The beautiful community of Priest River, Idaho sits at the confluence of two pristine rivers located 7 miles east of the Washington border and 75 miles south of the Canadian border. Visit Priest River and its approximately 1,700 friendly people, and you may find yourself staying for a long time! Priest River has a diversified economy reflecting the changing times of the American West, and is currently driven by the tourism and timber industries.
Priest River sits at an elevation of 2,100 feet, and enjoys a pleasant four-season climate: an annual rainfall of 23 inches and annual snowfall of 72 inches keeps the lakes and rivers full, and the nearby Schweitzer Ski Resort thriving. In the summer months, temperatures rarely exceed 90 degrees, and the many local rivers and lakes provide ample access for all water sports and activities.
The annual Timber Day Festival during the last weekend in July, along with the Priest River Museum and Timber Education Center, provide history and activities relating to the surrounding community. Additionally, several city parks, the Pend Oreille and Priest Rivers, and beautiful rural scenery in every direction offer a multitude of recreation opportunities.
The City of Priest River, population approximately 1,700 in 2020, is located in Bonner County and is truly a "town that logs built." Ever since the early 1890s when Italians from southern Italy flooded into the area to hew ties for the Great Northern Railroad, the woods product industry has fueled Priest River's economic engine. This has been both a blessing and a curse. Periodic downturns in timber's fortunes have been the norm over the years, but recent efforts to expand and diversify the economy have helped to address the problem. Today, timber isn't the only game in town, but it's still crucial to the community's economic well-being.
Answering the Great Northern's call for laborers, the Italians began arriving by 1892, and stayed when construction moved on. They settled an area on the east side of town and the river, that became known as the Italian Settlement. The Italian influx continued until about 1920. Priest River was known as "Little Italy" until well into the 1950s.

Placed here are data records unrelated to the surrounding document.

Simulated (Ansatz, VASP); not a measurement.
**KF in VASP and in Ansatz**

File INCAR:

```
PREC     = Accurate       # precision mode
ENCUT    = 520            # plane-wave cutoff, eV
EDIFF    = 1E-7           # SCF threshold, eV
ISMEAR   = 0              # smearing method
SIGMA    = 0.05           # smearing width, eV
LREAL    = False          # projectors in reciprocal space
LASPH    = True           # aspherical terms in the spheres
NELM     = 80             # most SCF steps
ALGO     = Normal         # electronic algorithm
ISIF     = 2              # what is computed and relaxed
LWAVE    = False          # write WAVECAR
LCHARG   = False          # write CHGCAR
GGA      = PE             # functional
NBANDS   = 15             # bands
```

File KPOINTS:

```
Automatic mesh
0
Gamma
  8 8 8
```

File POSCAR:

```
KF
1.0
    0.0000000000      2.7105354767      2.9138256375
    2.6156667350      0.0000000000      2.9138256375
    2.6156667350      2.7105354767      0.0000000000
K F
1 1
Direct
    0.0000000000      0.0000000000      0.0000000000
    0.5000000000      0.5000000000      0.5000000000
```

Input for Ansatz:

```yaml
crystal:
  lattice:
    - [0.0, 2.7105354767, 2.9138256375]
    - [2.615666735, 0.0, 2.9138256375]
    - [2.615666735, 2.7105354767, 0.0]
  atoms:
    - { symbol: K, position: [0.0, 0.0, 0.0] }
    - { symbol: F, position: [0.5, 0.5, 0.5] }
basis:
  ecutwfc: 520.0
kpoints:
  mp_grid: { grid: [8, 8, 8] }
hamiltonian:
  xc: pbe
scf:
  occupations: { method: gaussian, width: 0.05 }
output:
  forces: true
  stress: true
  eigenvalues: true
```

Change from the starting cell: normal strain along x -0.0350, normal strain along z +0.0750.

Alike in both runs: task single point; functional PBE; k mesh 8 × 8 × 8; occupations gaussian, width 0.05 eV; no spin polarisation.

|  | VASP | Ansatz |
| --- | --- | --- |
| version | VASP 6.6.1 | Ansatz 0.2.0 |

The original town of Priest River was situated on the east side of the Priest River at Keyser's Slough, near the confluence of the Priest and Pend Oreille Rivers. It was moved to its present location, on higher ground, following the great Pend Oreille River flood of 1894.
The name "priest" is believed to have been derived from the Kalispel Indian word "kaniksu," meaning "black robe," the name the Indians gave to the Jesuit missionary priests who worked among them. Priest Lake, a resort area to the north on US Highway 57, was referred to as Kaniksu Lake on some old maps.
Although the early pioneers tried other means of making a living, notably agriculture and mining, it was the dense virgin timber covering mountains and the valleys that soon became the means by which most people eked out a living. For decades, Priest River was a wide-open logging town. By 1920, according to the census, it was the fasted growing town in North Idaho.
From 1901 through 1949, an annual log drive on the Priest River took place each spring as the industry worked its way into the Priest Lake country. As far as is known, the drive was the last log drive to take place in the lower 48, except for the Clearwater drive, also in Idaho. The drive on the Priest River gave rise to an annual Logging Celebration, which lasted through 1980. Today, the town celebrates its loggin heritage with Priest River Timber Days, which is kicked off on the last Saturday of July.